It's worth making such basic points, which everyone knows, because a silent majority has been acquiescent in the culture of violence that everyone is decrying now. The phrase "silent majority" was invented in the Nixon era to ignite widespread resentment against the anti-war movement, a rise in crime and drug use and general permissiveness. It gave permission for scattered, unfocused anger and resentment to come together. For anyone on the left, this was moral chicanery, a way for right-wing politicians to exploit the underside of social antagonism while wearing a mask of pious rectitude.

It's time to test if there is a silent majority that is willing to come together for issues that stand for a healthy moral sense -- not social resentment and "values" issues that revolve around prejudice and reactionary religion. In his speech last week on gun safety, President Obama rightly said that incidents like Newtown reveal a complex issue, where guns are entangled with issues over mental health, the Second Amendment, police safety, school security and more. But he was also right in saying that complexity isn't an excuse for not acting.

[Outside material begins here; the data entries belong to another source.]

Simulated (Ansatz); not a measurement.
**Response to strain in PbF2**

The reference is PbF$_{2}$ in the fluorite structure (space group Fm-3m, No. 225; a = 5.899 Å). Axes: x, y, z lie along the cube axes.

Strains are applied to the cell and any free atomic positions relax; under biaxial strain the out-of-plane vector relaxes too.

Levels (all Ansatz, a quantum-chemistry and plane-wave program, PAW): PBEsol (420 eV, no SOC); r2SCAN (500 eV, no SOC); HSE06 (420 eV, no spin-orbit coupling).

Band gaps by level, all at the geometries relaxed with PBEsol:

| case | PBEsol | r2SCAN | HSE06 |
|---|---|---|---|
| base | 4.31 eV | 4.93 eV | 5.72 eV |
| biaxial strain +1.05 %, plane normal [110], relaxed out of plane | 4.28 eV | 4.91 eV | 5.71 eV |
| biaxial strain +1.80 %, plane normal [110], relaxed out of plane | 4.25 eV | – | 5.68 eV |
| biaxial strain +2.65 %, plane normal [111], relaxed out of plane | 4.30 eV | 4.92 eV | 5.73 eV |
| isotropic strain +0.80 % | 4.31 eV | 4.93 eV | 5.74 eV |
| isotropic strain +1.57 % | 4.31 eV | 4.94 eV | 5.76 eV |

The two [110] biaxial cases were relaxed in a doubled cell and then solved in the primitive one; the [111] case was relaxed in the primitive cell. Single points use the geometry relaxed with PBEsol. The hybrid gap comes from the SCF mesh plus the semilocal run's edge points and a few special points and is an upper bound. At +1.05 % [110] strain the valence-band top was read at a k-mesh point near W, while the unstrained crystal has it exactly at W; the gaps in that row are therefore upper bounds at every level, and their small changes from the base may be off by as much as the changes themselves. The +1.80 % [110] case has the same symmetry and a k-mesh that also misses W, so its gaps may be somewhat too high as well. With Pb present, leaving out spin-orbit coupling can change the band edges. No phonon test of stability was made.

The public has become lax over the past thirty years. The shock of the Newtown shootings has suddenly created a shift. According to the latest CNN poll, 62 percent of respondents favor a reinstatement of the ban on assault weapons, and the same majority would support a ban on high-capacity ammunition clips. But opinions don't create action when an entrenched minority wields political power. The NRA is doing what it has always done when the public gets aroused by a mass killing -- they lie low for a while, wait for the outcry to die down, and then move in to make sure that Congress is still under their control.

We need to strip away us-versus-them thinking on guns, which only leads into endless arguments over personal values. The gun culture in this country is implacable. They have no interest in compromise. Sensible gun laws galvanize their paranoia. On TV one hears the prevailing conspiracy theories: guns are needed so that individual citizens can protect themselves when an oppressive government turns on its citizens. Take away assault weapons, and it's a slippery slope to taking away all guns. And so it goes. Guns don't kill, people do. Every family needs a gun to protect itself from home invasion. A majority of Americans don't buy into these arguments, but they silently acquiesce to them.

Grief and shock should lead to an aroused majority that doesn't aim to change gun culture but simply to exert the will of the country. In 1996, Australia reacted to the crazed killing of 35 people in Tasmania by passing stiff gun control that included buying back semi-automatic weapons. Australia has a Wild West culture that dates back to its frontier days, and so there were plenty of semi-automatic weapons out there. The buy-back amounted to 600,000 weapons. The same thing needs to happen here. We can't shrug our shoulders once more, using "culture of violence" as an excuse for doing nothing. The rights of the minority have been tolerated too far when that minority stands for intractable intolerance itself.